Thursday, April 26, 2012
April 26, 1986, the number four reactor at the Chernobyl nuclear power plant near Kyiv, Ukraine, exploded in the world’s worst nuclear disaster to date. The fire caused by the accident burned for 10 days. The Chernobyl nuclear facility, consisting of four 1,000-megawatt reactors, was built and operated by the Soviet Union. At the time of the disaster, the Soviet Union neglected to immediately inform both its own people and its neighboring countries about the catastrophic disaster. The full truth about the incident was not released to the public until years later. A United Nations report estimates the number of deaths immediately caused by the disaster was about 4,000. However, some major environmental organizations have placed the estimated number of deaths much higher at approximately 100,000 people.

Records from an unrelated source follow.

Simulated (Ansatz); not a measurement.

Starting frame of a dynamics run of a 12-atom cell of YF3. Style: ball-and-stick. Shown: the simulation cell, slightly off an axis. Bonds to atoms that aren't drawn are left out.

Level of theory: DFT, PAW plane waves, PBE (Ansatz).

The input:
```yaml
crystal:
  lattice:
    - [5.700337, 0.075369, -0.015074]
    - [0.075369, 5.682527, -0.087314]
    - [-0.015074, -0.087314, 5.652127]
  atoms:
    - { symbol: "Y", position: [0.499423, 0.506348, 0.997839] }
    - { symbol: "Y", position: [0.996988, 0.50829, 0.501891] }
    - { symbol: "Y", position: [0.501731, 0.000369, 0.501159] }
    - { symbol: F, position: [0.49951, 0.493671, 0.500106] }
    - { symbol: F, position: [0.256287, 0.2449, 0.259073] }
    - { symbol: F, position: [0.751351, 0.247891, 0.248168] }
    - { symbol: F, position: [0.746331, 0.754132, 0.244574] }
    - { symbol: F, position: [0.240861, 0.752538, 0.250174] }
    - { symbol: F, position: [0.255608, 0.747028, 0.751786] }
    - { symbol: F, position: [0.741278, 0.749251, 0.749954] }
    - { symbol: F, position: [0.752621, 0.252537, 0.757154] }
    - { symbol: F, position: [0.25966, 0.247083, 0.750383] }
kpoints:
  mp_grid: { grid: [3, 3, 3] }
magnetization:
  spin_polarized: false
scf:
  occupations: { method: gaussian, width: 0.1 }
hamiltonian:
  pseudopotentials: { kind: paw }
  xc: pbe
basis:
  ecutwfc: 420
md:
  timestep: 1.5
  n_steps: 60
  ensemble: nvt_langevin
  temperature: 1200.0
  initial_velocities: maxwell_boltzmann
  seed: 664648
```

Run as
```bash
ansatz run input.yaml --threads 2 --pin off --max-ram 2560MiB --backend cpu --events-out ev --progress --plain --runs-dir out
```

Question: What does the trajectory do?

Today, 26 years after the Chernobyl nuclear disaster, the leaky, structurally unsound concrete and steel encasement, or “sarcophagus,” covering the remnants of the nuclear plant, remains a grave danger to local residents. One organization working with victims, Chabad’s Children of Chernobyl (CCOC), continues to bring the disaster’s youngest victims to safety. Recently, CCOC completed its 97th rescue mission, bringing 26 more children to safety. Since 1986, CCOC has helped give a better life to 2,822 children. In a statement marking commemorating the accident, founding CCOC board member, Nancy Spielberg (sister of famed director Steven Spielberg) said there are children still “facing devastating illnesses from radiation contamination—radiation that will be with us for thousands of years. As we’ve seen from the recent Fukushima Daiichi nuclear disaster in Japan, the impact from this kind of radioactivity is as devastating today as it was 26 years ago.”